GM Adds 971,000 Vehicles To Ignition Recall, Confirms 13th Death Tied To Defect

Not a good way to end the week for General Motors, which not only added 971,000 vehicles to the ignition-related recall that had already been issued for 1.6 million cars, it also confirmed that the defect is indeed tied to 13 deaths.

While the previous recall had stopped with model-year 2007 vehicles, the additional recall affects 2008-10 Chevrolet Cobalts, 2008-11 Chevrolet HHRs, 2008-10 Pontiac Solstices, 2008-10 Pontiac G5s and 2008-10 Saturn Sky vehicles.

The concern is that some of these newer vehicles may have been repaired using the same defective ignition switches that were used in the older cars. GM believes that only about 5,000 of the 971,000 cars will actually need an update, but says it is adding these cars out of caution.

Initial reports about the GM recall had tied the defect — in which the ignition switch can turn back into the “off” position unexpectedly, making vehicles difficult to control or stop, and deactivates the air bags — to 13 deaths, but GM would only confirm a dozen.

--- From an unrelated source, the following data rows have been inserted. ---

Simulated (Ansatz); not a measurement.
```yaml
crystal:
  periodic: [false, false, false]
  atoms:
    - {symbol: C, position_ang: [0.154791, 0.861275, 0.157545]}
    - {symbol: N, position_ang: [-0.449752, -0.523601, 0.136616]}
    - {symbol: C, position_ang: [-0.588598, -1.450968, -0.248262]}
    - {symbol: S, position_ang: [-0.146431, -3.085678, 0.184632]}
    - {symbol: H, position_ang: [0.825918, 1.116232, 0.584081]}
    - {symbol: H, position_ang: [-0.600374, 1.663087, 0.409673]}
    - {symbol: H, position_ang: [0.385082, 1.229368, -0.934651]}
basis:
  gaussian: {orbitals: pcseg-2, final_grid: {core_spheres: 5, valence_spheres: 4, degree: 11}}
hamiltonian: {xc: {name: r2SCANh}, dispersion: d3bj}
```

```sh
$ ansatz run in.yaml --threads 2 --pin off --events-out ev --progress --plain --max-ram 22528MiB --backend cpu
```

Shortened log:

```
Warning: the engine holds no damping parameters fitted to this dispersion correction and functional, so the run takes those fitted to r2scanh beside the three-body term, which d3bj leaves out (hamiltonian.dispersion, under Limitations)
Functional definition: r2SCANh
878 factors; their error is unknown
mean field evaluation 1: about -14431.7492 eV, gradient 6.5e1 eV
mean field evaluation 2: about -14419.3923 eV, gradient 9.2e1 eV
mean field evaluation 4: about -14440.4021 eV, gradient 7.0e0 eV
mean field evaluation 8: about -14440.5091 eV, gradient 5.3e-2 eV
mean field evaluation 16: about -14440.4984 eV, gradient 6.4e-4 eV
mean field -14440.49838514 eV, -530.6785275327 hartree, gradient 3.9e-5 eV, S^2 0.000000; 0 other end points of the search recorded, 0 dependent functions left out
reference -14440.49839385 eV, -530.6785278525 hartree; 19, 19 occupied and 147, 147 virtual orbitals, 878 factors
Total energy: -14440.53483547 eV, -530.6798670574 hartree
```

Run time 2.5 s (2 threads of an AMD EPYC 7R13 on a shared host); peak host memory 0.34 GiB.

Detroit News reports that Transport Canada had been investigating the June 2013 incident involving the crash of a 2007 Cobalt in Quebec, but that GM confirmed on Friday that a failure of the ignition was indeed involved in the fatal incident.

On April 4, a federal judge in Texas will hear arguments from GM and plaintiffs regarding an attempt to compel the carmaker to tell owners of recalled vehicles to not drive their cars until they have been fixed.

GM maintains that the cars are safe to drive, but has advised owners to only not have a keyring attached to their vehicles’ keys. It’s believed that having a heavy keychain or having the car key attached on a ring with several other keys can trigger the ignition defect.

This recall expansion comes the day after GM directed its dealers to stop selling their current inventories of Chevy Cruze vehicles with 1.4-liter turbo engines. The carmaker has yet to make public the reason for this move, but stop-sale orders are sometimes given in advance of safety recalls.